It is important to understand Radiant vs, Luminous Luminescence. Luminous is adjusted for the color perception of the human eye.

The perceived brightness, or luminous efficacy, of light is technically specified by the International Commission on Illumination (CIE). Each wavelength efficacy is related to a wavelength of 555nm (Lime Green).

LEDs are generally spec'ed in Luminous Flux. Luminous Intensity is a whole different thing.

But that's not all, Intensity is often confused with Illuminance and Luminance.

So we have four methods of measuring the amount of light emitting from an LED.

  1. Luminous Flux
  2. Luminous Intensity
  3. Illuminance
  4. Luminance

No one has asked the question what is the difference between these 4 measurement.

But that's not all. I touched on this in the previous answer.

The above 4 measurements relate only to Photometric units of measure.
The three basic units of light measurement are:

  1. Photometric (photometry)
  2. Radiometric (radiometry)
  3. Photonic (quantum)

Radiometry is the study of optical radiation of light, ultraviolet radiation, and infrared radiation. Radiometric is a measurement of the actual flux emitted from the light source.
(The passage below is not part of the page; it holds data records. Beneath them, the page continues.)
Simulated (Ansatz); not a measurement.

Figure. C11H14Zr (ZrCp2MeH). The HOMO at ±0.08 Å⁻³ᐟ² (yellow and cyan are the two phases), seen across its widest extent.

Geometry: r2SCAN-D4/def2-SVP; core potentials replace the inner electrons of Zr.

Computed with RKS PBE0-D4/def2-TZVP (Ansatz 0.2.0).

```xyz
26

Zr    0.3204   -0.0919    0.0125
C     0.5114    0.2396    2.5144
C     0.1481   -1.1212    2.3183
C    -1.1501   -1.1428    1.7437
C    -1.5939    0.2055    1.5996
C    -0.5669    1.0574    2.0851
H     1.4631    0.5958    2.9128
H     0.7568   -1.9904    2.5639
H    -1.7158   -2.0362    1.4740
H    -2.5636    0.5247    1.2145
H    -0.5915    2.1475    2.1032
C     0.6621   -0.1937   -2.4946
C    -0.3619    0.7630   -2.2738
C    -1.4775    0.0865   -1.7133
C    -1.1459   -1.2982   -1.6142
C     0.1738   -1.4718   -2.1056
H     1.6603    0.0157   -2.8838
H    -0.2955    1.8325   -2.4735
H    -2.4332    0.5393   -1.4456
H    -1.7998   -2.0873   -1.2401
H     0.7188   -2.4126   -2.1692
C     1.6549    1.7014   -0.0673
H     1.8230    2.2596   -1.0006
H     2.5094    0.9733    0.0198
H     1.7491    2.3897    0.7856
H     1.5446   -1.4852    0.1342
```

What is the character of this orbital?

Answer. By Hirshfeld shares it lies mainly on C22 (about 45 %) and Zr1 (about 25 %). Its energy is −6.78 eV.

Photonics measures light as quantum particles called photons. Photons are elementary particles of light which carry light's electromagnetic force. Photons, travel in straight lines at the speed of light, and carry a fixed amount of energy. Photons have two distinguishing characteristics, direction and wavelength. Photons are a quantum measurement of light particle energy measured in the quantity of photons per second. Typically measured with some sort of photon detector which counts the number of photons that hit the detector's surface within a period of time.

Photometry, is about human optical visual response to light (luminous spectral response). Photometric is a measurement of the flux emitted from the light source and then adjusted for its sensitivity to the human eye. Photometric measurements only includes light visible to humans. The human eye is most sensitive to green at a wavelength of 555nm (Lime Green) as determined by the CIE (International Commission on Illumination). This 555nm wavelength is the international photometric standard to which all other wavelengths are compared.

The following is from a paper I am currently writing titled "Understanding LEDs"
I am somewhat confident these number are relevant. I do need to have someone else verify they are correct before I publish.

I created this table for common LED colors
enter image description here

CIE sets the spectral luminous efficacy of the human eye for each wavelength starting a 555nm. The CIE defines photopic vision as 683 lumens/watt at 555 nm.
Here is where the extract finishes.